By Phillip Jones
While walking to my first class this semester, I was approached by a promoter for the ride sharing service Lyft. He enthusiastically informed me that Lyft had finally brought their services to the city of Athens and then handed me a card containing a code for $50 of Lyft credit. Like so many other cities, Athens has become a destination for ride sharing companies such as Lyft to set up shop and shake up the existing taxi industry.
To many, this has been a welcome change; Lyft and Uber have proven through their successful platforms that they have much to contribute to transportation systems in cities around the world. However, these ride-sharing services are usually only practical for infrequent social trips and for the relatively wealthy who can afford to hail a ride. Therefore, the question remaining is whether these ride-sharing models have more to offer to members of every socioeconomic class. If ride-sharing models were expanded to the point that they could become affordable methods of day-to-day transportation, they could become a much-needed addition to metropolitan area public transit systems.
Ride-sharing companies, the most popular being Uber and Lyft, began as Silicon Valley start-ups that launched in San Francisco in 2010 and 2012, respectively. Since then, they have had remarkable success, with Uber spreading to 536 cities worldwide and Lyft spreading to around 300 cities. Their rapid geographical expansion is even more impressive considering the backlash they faced from the traditional taxicab industry.
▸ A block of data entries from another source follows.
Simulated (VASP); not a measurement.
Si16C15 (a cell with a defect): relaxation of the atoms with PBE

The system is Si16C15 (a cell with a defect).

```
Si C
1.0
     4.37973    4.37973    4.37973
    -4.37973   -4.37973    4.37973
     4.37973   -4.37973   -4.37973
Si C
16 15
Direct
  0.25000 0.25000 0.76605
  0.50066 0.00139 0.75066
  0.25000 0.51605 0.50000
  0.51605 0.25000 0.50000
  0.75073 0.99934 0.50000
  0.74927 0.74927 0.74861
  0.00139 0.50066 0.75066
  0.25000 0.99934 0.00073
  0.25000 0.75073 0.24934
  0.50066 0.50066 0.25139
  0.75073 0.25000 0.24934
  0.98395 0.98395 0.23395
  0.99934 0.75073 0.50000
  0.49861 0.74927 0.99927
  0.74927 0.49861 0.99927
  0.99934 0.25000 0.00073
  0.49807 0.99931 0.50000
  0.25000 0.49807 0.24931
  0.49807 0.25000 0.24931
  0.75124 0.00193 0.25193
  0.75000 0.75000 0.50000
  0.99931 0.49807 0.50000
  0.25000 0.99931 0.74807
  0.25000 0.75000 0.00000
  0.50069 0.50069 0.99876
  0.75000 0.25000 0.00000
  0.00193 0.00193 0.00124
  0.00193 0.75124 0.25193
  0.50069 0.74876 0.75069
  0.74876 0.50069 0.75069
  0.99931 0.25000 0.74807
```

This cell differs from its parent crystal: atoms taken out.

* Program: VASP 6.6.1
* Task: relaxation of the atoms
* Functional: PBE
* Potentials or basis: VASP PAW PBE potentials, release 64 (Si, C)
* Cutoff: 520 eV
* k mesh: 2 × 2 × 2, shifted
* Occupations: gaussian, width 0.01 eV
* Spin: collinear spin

While such ride sharing services have forged their way into people’s everyday lives in recent years, their revolutionary business and technological designs should not be taken for granted quite yet. These services are a component of a relatively new phenomenon called the shared economy. Alex Stephany, author of “The Business of Sharing”, defines it broadly as “the value in taking underutilized assets and making them accessible online to a community, leading to a reduced need for ownership of those assets”.
Essentially, these platforms gather a supply of goods and services from users wishing to utilize the idling capacity of their assets and provide an efficient way for consumers to access those assets. In the context of the ride sharing service, platforms such as Uber and Lyft utilize a driver’s time and vehicle in order to create a supply of taxi rides for consumers who desire a quick and affordable way to get around town.
The societal benefits of these platforms are apparent; they reduce the necessity of owning a car, create value from underutilized resources, and provide a flexible way for Uber and Lyft drivers to supplement their incomes. However, Uber and Lyft are not a reliable way to get around on a daily basis. Currently, the lowest-cost Uber in Atlanta costs $0.12 per minute and $0.75 per mile with a base fare of one dollar, which is too expensive for every day use. For example, if a person were to Uber 20 miles each work day for a total of 40 minutes, this would cost more than $5000 a year just to commute to and from work. Therefore, these ride sourcing services are usually used for social trips between 10pm and 4am, which are times in which traditional public transit runs infrequently or is unavailable.
There is evidence that Atlanta’s public transit networks need to be addressed so that it can become an economical and efficient transportation solution for its rapidly growing metropolitan area. For example, according to a 2012 Politifact article, Metro Atlanta drivers spend on average 260 hours per year commuting to and from work. By comparison, similar sized metropolitan areas Detroit and Phoenix spend on average 210 hours and 205 hours per year, respectively.
This commuter burden can be much worse for those in lower socioeconomic situations. A 2014 article in Politico Magazine titled “Sprawled Out in Atlanta” explains how demographical changes in Atlanta are making the need for effective public transit imperative. Between 2000 and 2011, there has been a 159 percent rise in poverty rates in Atlanta’s suburbs, which is evidence that the urban poor are moving from the city center to the suburbs. The suburban poor are often left deadlocked in their communities due to their lack of access to cars and the inadequacies of Atlanta’s public transit.
This is large problem for the suburban poor. Harvard University researchers have conducted studies demonstrating a strong inverse correlation between commuting time and the odds of escaping poverty, suggesting that Atlanta’s inadequate transit system is a deterrent on economic mobility of the metropolitan poor.
Could the Shared Economy’s ride sharing services offer a possible solution to these problems? Both Uber and Lyft have carpooling services that match riders with drivers going in the same direction. By utilizing the empty space of commuter’s cars, these platforms provide a way for drivers to make some additional money and for the rider to get a necessary service at an inexpensive cost. Perhaps if these services were expanded upon and funded privately or publicly, they could become an efficient way to connect urban and suburban individuals to other forms of public transit.
There are doubts concerning the feasibility of the wide-scale use of ride sharing platforms. Would it ever be possible for ride sharing fares to go down far enough for it to be affordable for those living in poverty? Would the scale of ride sharing platforms ever become large enough to serve as a reliable way to commute to work? Are the pre-existing public transit routes, such as metros, subways, and buses, a better alternative to ridesharing?
Currently, it is unrealistic to think that ride sharing can provide a solution to all of Atlanta’s problems concerning public transportation. However, the inherently flexible, large-scale, and cost efficient nature of online ride sharing platforms should make them attractive prospects to policy makers concerned with improving transportation systems in Atlanta and other metropolitan areas. Only time will tell if governments and corporations will expand the benefit of ride sharing services to all of its metropolitan inhabitants. However, with information technology advancing at a breakneck speed, the wait will probably not be long.